Tourism to Turkey is on the rebound after 18 months of crisis caused by a combination of terrorist attacks and political instability.
The number of arrivals hit 2.9 million in May, up 16% on the same month the previous year, according to government figures.
The resurgence has come after hotels slashed prices across the country, enabling companies to at least stabilise their losses.
Osman Ayik, of the Champion Holiday Village near Antalya, chairman of the Turkey Hotelier’s Association, said only five per cent of the hotel’s 250 rooms were filled last summer.
“Everything stopped. It was like they pulled the shutters down,” he told the Financial Times.
Numbers have picked up since rates were cut and the government stepped in with more than $500 million of state support last year.

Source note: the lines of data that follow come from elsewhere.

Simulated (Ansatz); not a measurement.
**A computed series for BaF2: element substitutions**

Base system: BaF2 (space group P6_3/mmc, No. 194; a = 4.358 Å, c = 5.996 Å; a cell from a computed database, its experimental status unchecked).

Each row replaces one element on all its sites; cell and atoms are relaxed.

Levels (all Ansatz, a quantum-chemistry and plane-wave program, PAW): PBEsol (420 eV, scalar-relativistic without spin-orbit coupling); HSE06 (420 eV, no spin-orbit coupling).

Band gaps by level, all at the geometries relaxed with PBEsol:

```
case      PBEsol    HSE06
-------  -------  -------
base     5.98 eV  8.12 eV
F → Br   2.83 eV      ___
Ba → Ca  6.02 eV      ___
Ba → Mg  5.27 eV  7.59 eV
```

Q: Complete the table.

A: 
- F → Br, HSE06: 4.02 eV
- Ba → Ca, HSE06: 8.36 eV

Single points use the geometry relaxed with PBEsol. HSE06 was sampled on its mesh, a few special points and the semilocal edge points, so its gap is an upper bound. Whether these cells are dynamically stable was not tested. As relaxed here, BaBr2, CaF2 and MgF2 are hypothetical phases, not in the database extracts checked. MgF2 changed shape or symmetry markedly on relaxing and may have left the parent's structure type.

“In terms of tourist numbers, our figures are perfect right now,” Ayik said. “But in terms of income, we still need time for things to stabilise – first, we need to make up our losses.”
But he and others warn that while government support has prevented defaults and businesses closing, it cannot be sustained if the country’s interventionist policies in Syria’s civil war and in Iraq continues.
“If we keep getting involved in these political problems around the region — not only do you lose money, you end up spending money to save the businesses,” Ayik said.
Tourism was first hit when Russia banned charter flights to Turkey after one of its fighter jets was shot down by the Turkish military over the Syrian border in November 2015.
Russians, who accounted for one in 10 of the visitors to Turkey, the second-largest group behind Germans, vanished. By May 2016, the number of tourists from Russia had dropped by 92%.
The sector’s problems were exacerbated by a wave of terrorist attacks last year, including assaults on German tourists in Istanbul and the city’s Ataturk international airport.
A coup attempt then rocked the nation last July, and triggered a sweeping government crackdown that has seen more than 140,000 people arrested, dismissed or suspended.
The tourism crisis shaved nearly one per cent off Turkey’s gross domestic product last year, according to the International Monetary Fund.
The number of visitors to Turkey fell by almost a third in 2016 to about 25 million – the lowest in nine years.
That led to a drop in foreign currency into the country. The average overseas tourist in Turkey spends about $700, a crucial source of dollars to fund the country’s current account deficit. Travel services revenue fell $8 billion last year to $19 billion, according to central bank data.
The pick-up this year follows Russia lifting its sanctions on Turkey, and a fall in terrorist attacks since a gunman killed 39 people at an Istanbul nightclub on New Year’s Day.
The economy has also showed signs of stabilising after president Recep Tayyip Erdogan won a referendum on a new constitution in April.
But even if tourism rebounds this summer, the industry still faces challenges as it is burdened with about $17 billion in debt, the FT reported.
Tim Ash, a senior sovereign strategist at BlueBay Asset Management, said avoiding instability that has blighted Middle East countries and preventing further terrorist attacks will be crucial.
“They can live with a drop in tourism for a year or two, but if it ends up in a Tunisia or Egypt situation, then the brand is really lost,” he said. “But improving the security situation might mean changing foreign policy.”